In principle, the progress of predicted order probabilities could also be visualized with vector-based machine learning methods like logistic regression, but in a cumbersome and inefficient way: We would need to re-calculate all hand-engineered features at every single time-step. This would be a highly redundant process: The features at time-step t would represent the complete history until t and not only what happened between t-1 and t. In contrast, all calculations and probabilities come for free in the prediction process of an RNN, as RNNs model sequences in a natural, direct way. More importantly, with vector-based machine learning methods, we would still need to interpret the hand-engineered features at every time-step to make sense of the model. If you have hundreds or thousands of features, and features are correlated and have been preprocessed, this is usually a complex and confusing task.

Wrap up and next steps

When you have a detailed understanding of your domain or when you're building your first predictive models, feature engineering with logistic regression, random forests and the like are a great way to start.

The future of modeling sequential data, however, seems to belong to deep learning methods: They do most of the feature engineering for you while achieving superior accuracy. RNNs process sequences in a natural way and are therefore particularly promising for modeling consumer behavior in e-commerce. They are a versatile tool if prediction tasks are diverse and when feature engineering becomes more cumbersome.

At the same time, RNNs are great in explaining the reasoning in the prediction for individual consumers, again due to their natural modeling of sequences.
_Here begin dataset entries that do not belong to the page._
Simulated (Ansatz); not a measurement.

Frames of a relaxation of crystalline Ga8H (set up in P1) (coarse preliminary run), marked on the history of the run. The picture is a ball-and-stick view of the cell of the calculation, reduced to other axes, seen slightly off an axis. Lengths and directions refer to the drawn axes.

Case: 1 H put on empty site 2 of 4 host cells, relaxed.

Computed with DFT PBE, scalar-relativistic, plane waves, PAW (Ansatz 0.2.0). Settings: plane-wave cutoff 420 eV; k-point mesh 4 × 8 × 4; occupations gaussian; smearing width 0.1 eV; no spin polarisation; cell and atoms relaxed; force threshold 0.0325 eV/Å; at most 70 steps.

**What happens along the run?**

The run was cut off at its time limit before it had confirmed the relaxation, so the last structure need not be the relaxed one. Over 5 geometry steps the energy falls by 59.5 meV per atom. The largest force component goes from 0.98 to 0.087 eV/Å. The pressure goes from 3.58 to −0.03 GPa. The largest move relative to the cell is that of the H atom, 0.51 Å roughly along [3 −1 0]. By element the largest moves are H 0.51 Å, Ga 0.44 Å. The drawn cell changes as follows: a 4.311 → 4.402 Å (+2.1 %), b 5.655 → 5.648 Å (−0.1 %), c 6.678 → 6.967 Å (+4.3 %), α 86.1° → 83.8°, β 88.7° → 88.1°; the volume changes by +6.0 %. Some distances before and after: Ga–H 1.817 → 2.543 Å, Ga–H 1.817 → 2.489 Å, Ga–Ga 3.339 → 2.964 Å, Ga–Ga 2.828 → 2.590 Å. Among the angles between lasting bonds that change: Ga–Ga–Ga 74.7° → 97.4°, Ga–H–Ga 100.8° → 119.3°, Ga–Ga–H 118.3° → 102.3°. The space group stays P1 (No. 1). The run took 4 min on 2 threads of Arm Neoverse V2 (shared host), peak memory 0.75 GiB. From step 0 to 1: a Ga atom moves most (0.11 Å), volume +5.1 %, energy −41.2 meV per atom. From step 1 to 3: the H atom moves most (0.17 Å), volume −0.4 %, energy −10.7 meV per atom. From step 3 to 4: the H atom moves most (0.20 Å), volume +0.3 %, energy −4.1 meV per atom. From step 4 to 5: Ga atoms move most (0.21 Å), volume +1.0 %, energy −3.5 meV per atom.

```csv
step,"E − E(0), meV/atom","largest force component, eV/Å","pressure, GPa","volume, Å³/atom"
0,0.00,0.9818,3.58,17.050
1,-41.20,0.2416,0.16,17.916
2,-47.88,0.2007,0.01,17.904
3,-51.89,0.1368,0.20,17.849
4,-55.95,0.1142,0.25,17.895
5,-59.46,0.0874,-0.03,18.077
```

In practice, rolling out and maintaining deep learning models is more challenging than using traditional machine learning models. Nevertheless, the gains may be well worth the effort.

At Zalando AdTech Lab Hamburg, we have set up a product prototype based on RNN models; we’re now working towards a production system based on RNNs. This is appealing for us as we want to employ machine learning models for an increasing number of use cases while incorporating more features. At the same time, we want to ensure that the predictions of our models are transparent and comprehensible even for non-experts.